I did not test it, but it is probably necessary to have unique labels (-L) between the ESP on sda and sdb.

This will generate a printout of the current boot order, e.g.

Timeout: 0 seconds
BootOrder: 0009,0008,0000,0001,0002,000B,0003,0004,0005,0006,0007
Boot0000  Windows Boot Manager
Boot0001  DTO UEFI USB Floppy/CD
Boot0002  DTO UEFI USB Hard Drive
Boot0003* DTO UEFI ATAPI CD-ROM Drive
Boot0004  CD/DVD Drive 
Boot0005  DTO Legacy USB Floppy/CD
Boot0006* Hard Drive
Boot0007* IBA GE Slot 00C8 v1550
Boot0008* Ubuntu
Boot000B  KingstonDT 101 II PMAP
Boot0009* Ubuntu #2

Note that Ubuntu #2 (sdb) and Ubuntu (sda) are the first in the boot order.

Reboot

Now we are ready to reboot.

exit # from chroot
exit # from sudo -s
sudo reboot

The system should now reboot into Ubuntu (You may have to remove the Ubuntu Live installation media first.)

After boot, you may run

sudo update-grub

to attach the Windows boot loader to the grub boot chain.

Virtual machine gotchas

If you want to try this out in a virtual machine first, there are some caveats: Apparently, the NVRAM that holds the UEFI information is remembered between reboots, but not between shutdown-restart cycles. In that case, you may end up at the UEFI Shell console. The following commands should boot you into your machine from /dev/sda1 (use FS1: for /dev/sdb1):

FS0:
\EFI\ubuntu\grubx64.efi

The first solution in the top answer of UEFI boot in virtualbox - Ubuntu 12.04 might also be helpful.

Simulating a disk failure

Failure of either RAID component device can be simulated using mdadm. However, to verify that the boot stuff would survive a disk failure I had to shut down the computer and disconnecting power from a disk. If you do so, first ensure that the md devices are sync'ed.

cat /proc/mdstat 

Personalities : [linear] [multipath] [raid0] [raid1] [raid6] [raid5] [raid4] [raid10] 
md1 : active raid1 sdb3[2] sda3[0]
      216269952 blocks super 1.2 [2/2] [UU]
      bitmap: 2/2 pages [8KB], 65536KB chunk

md0 : active raid1 sda2[0] sdb2[2]
      33537920 blocks super 1.2 [2/2] [UU]
      bitmap: 0/1 pages [0KB], 65536KB chunk

unused devices: <none>

In the instructions below, sdX is the failed device (X=a or b) and sdY is the ok device.

Disconnect a drive

Shutdown the computer. Disconnect a drive. Restart. Ubuntu should now boot with the RAID drives in degraded mode. (Celebrate! This is what you were trying to achieve! ;)

cat /proc/mdstat 

Personalities : [linear] [multipath] [raid0] [raid1] [raid6] [raid5] [raid4] [raid10] 
md1 : active raid1 sda3[0]
      216269952 blocks super 1.2 [2/1] [U_]
      bitmap: 2/2 pages [8KB], 65536KB chunk

md0 : active raid1 sda2[0]
      33537920 blocks super 1.2 [2/1] [U_]
      bitmap: 0/1 pages [0KB], 65536KB chunk

unused devices: <none>

Recover from a failed disk

This is the process to follow if you have needed to replace a faulty disk. If you want to emulate a replacement, you may boot into a Ubuntu Live session and use

dd if=/dev/zero of=/dev/sdX

to wipe the disk clean before re-rebooting into the real system. If you just tested the boot/RAID redundancy in the section above, you can skip this step. However, you must at least perform steps 2 and 4 below to recover full boot/RAID redundancy for your system.

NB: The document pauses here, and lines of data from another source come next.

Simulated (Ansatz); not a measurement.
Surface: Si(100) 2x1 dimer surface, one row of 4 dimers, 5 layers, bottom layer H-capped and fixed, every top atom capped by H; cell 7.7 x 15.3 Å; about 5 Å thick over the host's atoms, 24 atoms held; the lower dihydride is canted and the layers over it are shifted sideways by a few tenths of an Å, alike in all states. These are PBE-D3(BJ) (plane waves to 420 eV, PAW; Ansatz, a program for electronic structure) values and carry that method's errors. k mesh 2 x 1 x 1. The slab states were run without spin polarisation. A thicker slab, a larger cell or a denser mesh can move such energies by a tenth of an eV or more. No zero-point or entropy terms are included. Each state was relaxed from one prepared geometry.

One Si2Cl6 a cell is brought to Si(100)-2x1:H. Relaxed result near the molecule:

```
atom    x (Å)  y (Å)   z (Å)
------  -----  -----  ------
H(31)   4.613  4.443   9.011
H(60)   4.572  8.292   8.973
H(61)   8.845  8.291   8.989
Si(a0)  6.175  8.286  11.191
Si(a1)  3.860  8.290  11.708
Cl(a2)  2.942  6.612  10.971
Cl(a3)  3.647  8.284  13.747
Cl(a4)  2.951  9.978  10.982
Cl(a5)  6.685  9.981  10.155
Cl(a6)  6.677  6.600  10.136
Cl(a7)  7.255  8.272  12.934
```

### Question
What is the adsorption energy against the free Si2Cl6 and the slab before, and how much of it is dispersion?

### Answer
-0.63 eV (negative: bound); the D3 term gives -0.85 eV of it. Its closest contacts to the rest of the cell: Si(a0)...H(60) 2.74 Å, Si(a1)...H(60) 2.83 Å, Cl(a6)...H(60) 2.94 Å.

Restoring the RAID+boot system after a disk replacement requires the following steps:

  1. Partition the new drive.
  2. Add partitions to md devices.
  3. Clone the boot partition.
  4. Add an EFI record for the clone.

1. Partition the new drive

Copy the partition table from the healthy drive:

sudo sgdisk /dev/sdY -R /dev/sdX

Re-randomize UUIDs on the new drive.

sudo sgdisk /dev/sdX -G

2. Add to md devices

sudo mdadm --add /dev/md0 /dev/sdX2
sudo mdadm --add /dev/md1 /dev/sdX3

3. Clone the boot partition

Clone the ESP from the healthy drive. (Careful, maybe do a dump-to-file of both ESPs first to enable recovery if you really screw it up.)

sudo dd if=/dev/sdY1 of=/dev/sdX1

4. Insert the newly revived disk into the boot order

Add an EFI record for the clone. Modify the -L label as required.

sudo efibootmgr -c -g -d /dev/sdX -p 1 -L "Ubuntu #2" -l '\EFI\ubuntu\grubx64.efi'

Now, rebooting the system should have it back to normal (the RAID devices may still be sync'ing)!

Why the sleep script?

It has been suggested by the community that adding a sleep script might be unnecessary and could be replaced by using GRUB_CMDLINE_LINUX="rootdelay=30" in /etc/default/grub followed by sudo update-grub. This suggestion is certainly cleaner and does work in a disk failure/replace scenario. However, there is a caveat...

I disconnected my second SSD and found out that with rootdelay=30, etc. instead of the sleep script:
1) The system does boot in degraded mode without the "failed" drive.
2) In non-degraded boot (both drives present), the boot time is reduced. The delay is only perceptible with the second drive missing.

1) and 2) sounded great until I re-added my second drive. At boot, the RAID array failed to assemble and left me at the initramfs prompt without knowing what to do. It might have been possible to salvage the situation by a) booting to the Ubuntu Live USB stick, b) installing mdadm and c) re-assembling the array manually but...I messed up somewhere. Instead, when I re-ran this test with the sleep script (yes, I did start the HOWTO from the top for the nth time...), the system did boot. The arrays were in degraded mode and I could manually re-add the /dev/sdb[23] partitions without any extra USB stick. I don't know why the sleep script works whereas the rootdelay doesn't. Perhaps mdadm gets confused by two, slightly out-of-sync component devices, but I thought mdadm was designed to handle that. Anyway, since the sleep script works, I'm sticking to it.

It could be argued that removing a perfectly healthy RAID component device, re-booting the RAID to degraded mode and then re-adding the component device is an unrealistic scenario: The realistic scenario is rather that one device fails and is replaced by a new one, leaving less opportunity for mdadm to get confused. I agree with that argument. However, I don't know how to test how the system tolerates a hardware failure except to actually disable some hardware! And after testing, I want to get back to a redundant, working system. (Well, I could attach my second SSD to another machine and swipe it before I re-add it, but that's not feasible.)

In summary: To my knowledge, the rootdelay solution is clean, faster than the sleep script for non-degraded boots, and should work for a real drive failure/replace scenario. However, I don't know a feasible way to test it. So, for the time being, I will stick to the ugly sleep script.